Love… exciting and new….

This is a love letter.

To an anime character.

I know, I know… this is why all the Readers here are strictly Mythical. Even if someone did stumble into this dusty dead-end on the internet, the previous two sentences will have made them desperately stab at the back button, if not the off button itself.

That’s all good and fine; I’m well used to talking to myself. Seeing as how no one else listens anyway.

So I shall carry on.


Now, where was I… oh, yes, love letter, to an anime character.

I didn’t, please note, say I was in love with the anime character. Damn near everyone reading those first two sentences will have thought that’s what I said. This is partly because the English language uses the word “love” for too damn many distinct things/emotions, and it gets everyone confused. There is also the difference between “loving” something, and “being in love” with something/someone.

I love bananas. I am not in love with bananas.

I hope that makes the next sentence more clear. For you see, I love Chitanda Eru, from the anime Hyouka. I am not in love with the character, though.

I’m belaboring the distinction because it’s the men who don’t have that distinction clear in their minds, that end up being shown on TV shows as they take their dakimakura pillows of their loved character out in public on dates. (For the record, I don’t even own a dakimakura pillow, so there. And aren’t you surprised, oh Mythical Reader, that the character is not from K-On!?) (there’s too much punctuation at the end of that sentence, but oh well)

So, what do I mean, then, when I say that I love Chitanda Eru?

Well, let’s take the long way around. Let me talk about the show, Hyouka, itself first. Oh, spoiler warnings and the like.

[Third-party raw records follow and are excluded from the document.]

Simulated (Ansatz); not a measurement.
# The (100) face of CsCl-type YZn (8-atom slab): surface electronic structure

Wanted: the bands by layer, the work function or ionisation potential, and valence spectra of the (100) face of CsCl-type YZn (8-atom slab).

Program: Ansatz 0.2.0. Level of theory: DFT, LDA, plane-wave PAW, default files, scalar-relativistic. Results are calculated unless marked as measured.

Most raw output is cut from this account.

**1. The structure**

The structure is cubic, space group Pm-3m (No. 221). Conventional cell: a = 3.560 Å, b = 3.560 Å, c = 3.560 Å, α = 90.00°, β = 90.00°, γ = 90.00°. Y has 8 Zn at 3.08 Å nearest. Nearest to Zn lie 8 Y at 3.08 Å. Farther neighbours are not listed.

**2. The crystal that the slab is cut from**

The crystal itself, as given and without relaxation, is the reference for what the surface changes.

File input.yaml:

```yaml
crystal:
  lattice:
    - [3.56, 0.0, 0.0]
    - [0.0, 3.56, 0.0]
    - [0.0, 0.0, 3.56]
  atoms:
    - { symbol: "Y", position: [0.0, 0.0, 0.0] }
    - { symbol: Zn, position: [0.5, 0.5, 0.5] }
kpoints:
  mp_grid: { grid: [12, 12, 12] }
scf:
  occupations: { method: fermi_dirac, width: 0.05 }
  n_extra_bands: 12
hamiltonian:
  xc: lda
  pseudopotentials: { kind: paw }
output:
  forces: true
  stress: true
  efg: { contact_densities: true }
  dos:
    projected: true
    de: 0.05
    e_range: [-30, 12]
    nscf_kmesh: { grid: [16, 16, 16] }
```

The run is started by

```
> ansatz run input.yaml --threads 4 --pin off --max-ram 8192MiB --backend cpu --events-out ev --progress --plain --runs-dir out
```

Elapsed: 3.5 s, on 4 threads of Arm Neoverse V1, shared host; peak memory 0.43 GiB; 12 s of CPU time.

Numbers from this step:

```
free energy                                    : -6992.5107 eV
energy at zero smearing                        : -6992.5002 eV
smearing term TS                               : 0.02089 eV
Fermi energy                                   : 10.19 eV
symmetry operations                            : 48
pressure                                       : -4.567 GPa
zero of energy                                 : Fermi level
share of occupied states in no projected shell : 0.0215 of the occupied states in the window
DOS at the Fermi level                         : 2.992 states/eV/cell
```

Hyouka is an anime with a mystery theme. The “main” character, Houtarou Oreki, doesn’t like to do anything he doesn’t have to, but throughout the show he gets pulled into solving mysteries big and small. Usually the one doing the pulling is Chitanda. The subplot throughout is that Chitanda is changing Houtarou, and that he’s slowly… well, I won’t spoil everything. But when Chitanda says her phrase “I’m curious!” and looks at Houtarou, that’s it, he’s hooked. And he knows it.

Why?

Same reason I’m in love with Chitanda.

She’s a really well-rounded character. In some ways, she is very innocent, coming from a well-known family in a small Japanese town, and has thus been sheltered in many ways. But she’s not stupid, either. In many cases she’s shown to have a much better grasp of the social intricacies of Japanese society than Houtarou does. She’s kind, but not a pushover. She’s gentle, but can be strong. And she is, of course, curious. Not just about the mysteries in the show, but about what is going on around her, about life, about the people she interacts with. Frankly, she is sweet and nice.

Is she a moe character? Yes, without doubt. But not a one-dimensional moe character.

Most anime shows that are based on mysteries have very little re-watchability — because once you know the solution to the mystery, why watch it again? The character of Chitanda makes watching Hyouka again a pleasure.

But it will probably never get licensed for North America. It’s too subtle, too outside the standard anime marketing targets, as it lacks big boobs and it lacks robots. There aren’t even any explosions or gunfire. (well, a squirt gun.)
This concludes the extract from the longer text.